This predicament could not have been anticipated. Two years ago, when the firm first came to the industrial park, the local government entered into a framework agreement with it, allowing the company to discharge waste water with a COD (chemical oxygen demand, a main index of water pollution) concentration of 1,000 parts per million. Although the applicable national major pollutants discharge standard for COD was 500ppm, the local government reduced the standard to encourage foreign investment, and this was encouraged and approved by the provincial government. However, in early 2007, the local government started to strictly implement the national major pollutant discharge standards.
After prodigious efforts spent lobbying the local authority, the company obtained written confirmation of a two-year grace period allowing it to continue to apply the old standard until the end of 2009. However, the waste water treatment plant in the industrial park now refuses to accept any effluent from the company if the COD concentration is above 500ppm. For this firm, investment in environmental protection facilities to bring down the COD concentration is not economically viable unless the total production capacity is increased – but that was not part of the original business plan.
It is not only in one industrial park, or in one province, that the Chinese government is tightening its environmental policies. Rather, this is a nationwide campaign aimed at responding to the severe environmental situation in China and increasing pressure from the international community and the Chinese public.
As a country that generates 83 percent of its power from coal, China is the planet's largest emitter of COD and sulphur dioxide (SO2). Some experts are already reporting that China has replaced the United States as the largest carbon dioxide emitter. The World Bank's 2006 Development Indicators showed that China had 16 of the world's 20 most polluted cities. A 2007 World Bank report estimates that the cost of air and water pollution in China is between 3.5 and 8 percent of GDP.
Rapid economic development and a steep increase in the urban population has caused a serious threat to the sustainability of the Chinese economy, and as the PRC Government is painfully aware, also risks endangering political and social stability.

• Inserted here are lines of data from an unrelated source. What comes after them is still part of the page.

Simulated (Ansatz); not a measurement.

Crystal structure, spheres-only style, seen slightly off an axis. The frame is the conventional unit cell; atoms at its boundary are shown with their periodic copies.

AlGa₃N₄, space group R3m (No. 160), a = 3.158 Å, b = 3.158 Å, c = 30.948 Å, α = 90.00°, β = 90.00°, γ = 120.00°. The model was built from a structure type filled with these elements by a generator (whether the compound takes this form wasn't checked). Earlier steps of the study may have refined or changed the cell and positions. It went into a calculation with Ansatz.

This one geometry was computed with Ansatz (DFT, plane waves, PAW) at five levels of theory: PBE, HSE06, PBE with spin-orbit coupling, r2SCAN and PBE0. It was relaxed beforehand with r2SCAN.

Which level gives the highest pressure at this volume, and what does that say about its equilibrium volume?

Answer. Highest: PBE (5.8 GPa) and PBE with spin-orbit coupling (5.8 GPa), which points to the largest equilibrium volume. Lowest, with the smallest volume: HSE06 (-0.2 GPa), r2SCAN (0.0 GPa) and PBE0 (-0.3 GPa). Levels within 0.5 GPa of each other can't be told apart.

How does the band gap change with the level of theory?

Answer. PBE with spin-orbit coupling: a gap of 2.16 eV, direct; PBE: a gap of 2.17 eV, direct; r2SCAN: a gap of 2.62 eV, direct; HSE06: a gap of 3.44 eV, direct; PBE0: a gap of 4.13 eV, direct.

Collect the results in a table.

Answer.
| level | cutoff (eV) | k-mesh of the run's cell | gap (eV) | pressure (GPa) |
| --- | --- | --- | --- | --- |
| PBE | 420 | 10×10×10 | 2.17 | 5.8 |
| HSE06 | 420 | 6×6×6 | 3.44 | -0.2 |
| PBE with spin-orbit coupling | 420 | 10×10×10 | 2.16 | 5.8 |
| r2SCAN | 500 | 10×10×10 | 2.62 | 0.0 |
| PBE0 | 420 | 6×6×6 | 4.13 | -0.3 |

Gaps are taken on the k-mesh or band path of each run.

The Chinese government now seems unprecedentedly determined to tackle the country's environmental problems. In its 11th Five-Year Plan, the government vowed to bring down SO2 and COD emissions by 10 percent by 2010, and to reduce energy consumption per unit of GDP by 20 percent by 2010. However, due to lack of strong implementing measures in the first year of the plan, the Chinese government failed to meet its target. Now, following this failure, the government has put in place more vigorous measures in order to meet its ambitious targets.
Previously, GDP growth was the only economic indicator used to judge officials' performance. An investigation conducted last year by the State Environment Protection Administration (SEPA, which was upgraded to the Ministry of Environmental Protection in March of this year) of some 126 industrial parks in 11 provinces showed that nearly 90 percent of these parks were not complying with environmental regulations. Regulatory breaches included officials approving projects beyond their proper powers, lowering environmental impact assessment grades, and failing to implement the "three simultaneities" rules, which require environmental protection facilities to be designed, constructed and put into operation simultaneously with the main body of a construction project.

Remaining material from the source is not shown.